Four Steps To Avoid a Failed Jonathan Presidency

By Kamar Bakrin

Truth be told, a failed Jonathan presidency will simply be a continuation of a long tradition in Nigerian governance. Despite all the noise about how “this time, it is different”, the brutal truth is that it is not. The elements which supposedly make it different have been present in equal or higher doses in previous administrations: a clear mandate, a president from a minority ethnic group, huge amount of public goodwill, a majority in the national assembly etc.


As for the qualities that make Jonathan unique: a good heart, calm disposition, listening ear and love for Nigeria; well, I hate to break it to you but we have had all of that before and it didn’t take us very far, at least not in the right direction.

Along with the fact that we have never lacked for blue-prints, development plans, several-point agendas, etc., you quickly realise that the prognosis isn’t looking so great.

But it doesn’t have to be like that; especially because the world is moving on with or without a Nigeria that gets its act together. However, if you study Nigeria’s leadership history, you will find that the times we have shown a semblance of progress have been when the incumbent administration has addressed one or more of certain elements. Jonathan can vastly improve his chances of success by working this handful of levers at the same time. So, following are things he can do to truly buck the dismal trend:

(1)Pick a stellar team
The problems of Nigeria do not require further articulation. Even an average product of our lousy educational system can do a decent job of identifying the problems and proffering solutions. Rather, we need the most competent people to take charge of the ministries, departments and agencies, both the ‘juicy’ and ‘sahara’ types and actually execute at world-class levels. Spend the time between now and May 29 to search for the most capable Nigerians at home and abroad. Go through a rigorous process of matching them to the positions especially keeping in mind the priorities in each sector.

Do not make the fatal mistake of distributing executive MDA appointments as ‘settlement’. If you must reward people, then perhaps, use some of the Board positions at the various agencies, but please do even these sparingly.


(2) Focus on the most important things
It is critical to concentrate on infrastructure, food, human capital development, security and improving public service efficiency. Yes, I know it is in the manifesto, but we know how manifestos work in Nigeria. So, please, actually focus on them. The word Focus does not even begin to address the importance. Make it an obsession: dedicate the best of our best resources to them, beg for more resources from richer nations, spend the bulk of your time supervising initiatives in these areas!
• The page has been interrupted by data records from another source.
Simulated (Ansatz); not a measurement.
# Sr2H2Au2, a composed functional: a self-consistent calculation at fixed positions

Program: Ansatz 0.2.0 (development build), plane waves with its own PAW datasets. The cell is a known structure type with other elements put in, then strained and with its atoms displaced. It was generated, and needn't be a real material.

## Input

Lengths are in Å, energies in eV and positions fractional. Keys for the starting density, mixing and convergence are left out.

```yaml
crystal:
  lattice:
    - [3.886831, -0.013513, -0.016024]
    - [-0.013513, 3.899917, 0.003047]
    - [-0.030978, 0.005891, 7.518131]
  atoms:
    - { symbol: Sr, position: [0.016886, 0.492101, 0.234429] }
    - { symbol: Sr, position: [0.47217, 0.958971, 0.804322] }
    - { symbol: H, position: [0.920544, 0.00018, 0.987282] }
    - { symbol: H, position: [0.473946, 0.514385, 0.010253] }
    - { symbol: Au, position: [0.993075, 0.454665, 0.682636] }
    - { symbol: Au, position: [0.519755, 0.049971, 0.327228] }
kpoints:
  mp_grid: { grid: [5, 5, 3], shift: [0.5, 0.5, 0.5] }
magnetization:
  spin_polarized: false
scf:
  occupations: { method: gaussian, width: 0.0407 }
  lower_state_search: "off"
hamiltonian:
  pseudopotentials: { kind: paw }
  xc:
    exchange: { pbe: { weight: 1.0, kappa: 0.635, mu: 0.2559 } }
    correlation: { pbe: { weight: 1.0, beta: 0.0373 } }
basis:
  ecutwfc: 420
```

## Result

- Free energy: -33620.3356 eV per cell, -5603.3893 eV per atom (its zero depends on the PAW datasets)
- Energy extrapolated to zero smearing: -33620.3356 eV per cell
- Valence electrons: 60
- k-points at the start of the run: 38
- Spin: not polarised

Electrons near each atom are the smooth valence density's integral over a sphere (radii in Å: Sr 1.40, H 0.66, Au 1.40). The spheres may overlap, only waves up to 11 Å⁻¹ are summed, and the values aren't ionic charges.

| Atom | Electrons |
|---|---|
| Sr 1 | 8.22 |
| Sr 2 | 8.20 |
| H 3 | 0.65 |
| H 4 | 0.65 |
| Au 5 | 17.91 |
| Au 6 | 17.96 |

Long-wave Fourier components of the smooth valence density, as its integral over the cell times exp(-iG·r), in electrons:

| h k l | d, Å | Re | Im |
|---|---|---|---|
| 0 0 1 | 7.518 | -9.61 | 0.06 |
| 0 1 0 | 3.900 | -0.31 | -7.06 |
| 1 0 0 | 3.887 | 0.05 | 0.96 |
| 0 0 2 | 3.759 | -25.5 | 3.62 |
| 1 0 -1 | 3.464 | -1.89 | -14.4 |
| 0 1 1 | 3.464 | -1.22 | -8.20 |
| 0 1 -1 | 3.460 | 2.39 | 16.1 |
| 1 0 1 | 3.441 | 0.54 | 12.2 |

This also requires that they be well managed, with clear deliverables and timelines for hitting relevant milestones. Avoid blandishments about improving the quality of life of the people, delivering the dividends of democracy or crowing about how many billions have been spent on projects. Think, talk and act in terms of specific, measurable outcomes that impact the people on a sustainable basis.

There are so many non-priority areas that take up time and resources. Please minimise the distraction from these areas. Anyway, just fill your to-do list with the most important things and these others will find their rightful place at the back of the queue.

(3) Fight corruption
You will not succeed at anything else if you fail to tackle this. To bring it home, even if we judiciously deploy 100% of our resources, it will not be sufficient to make us one of the 20 leading economies in the time frame we have been bandying about. Now consider that a hefty chunk of these resources is frittered away on unnecessary recurrent expenditure or stolen outright. The paradox is that a lot of the stolen money goes towards 2 things: to rig elections, which will not be necessary if governance is good; and to provide private infrastructure at a higher unit cost than would have been incurred on spending it on what it was intended for in the first place.

Therefore, strengthen the existing organs to plug the leakages and making it extremely unattractive to steal. How? The same way you delivered on your promise of free and fair elections: appoint the right persons, fund them adequately and stay out of their way.

(4)Lead!
The common refrain, though I wonder why people feel compelled to state it, is that ‘I voted for Goodluck not PDP’. Well, it is payback time sir! If we are to believe the election results, it was you people overwhelmingly voted for: not Buhari, not PDP, not MEND, not OBJ, certainly not Madam Patience but YOU!

So, step forward and take charge. This means many things. First, you must be take responsibility: for the future direction of Nigeria, for resolving crises whenever, wherever and in whatever form they occur, for the misdeeds of your officials, for the safety and security of your citizens. In short sir, you are responsible for Nigeria.

Also, you must actively manage the country’s affairs: develop the roadmap, organise the resources required to deliver and manage the daily task of delivering it. Oh, I almost forgot, it would be nice to occasionally let us know how things are going.

All the best, or should I say Good luck?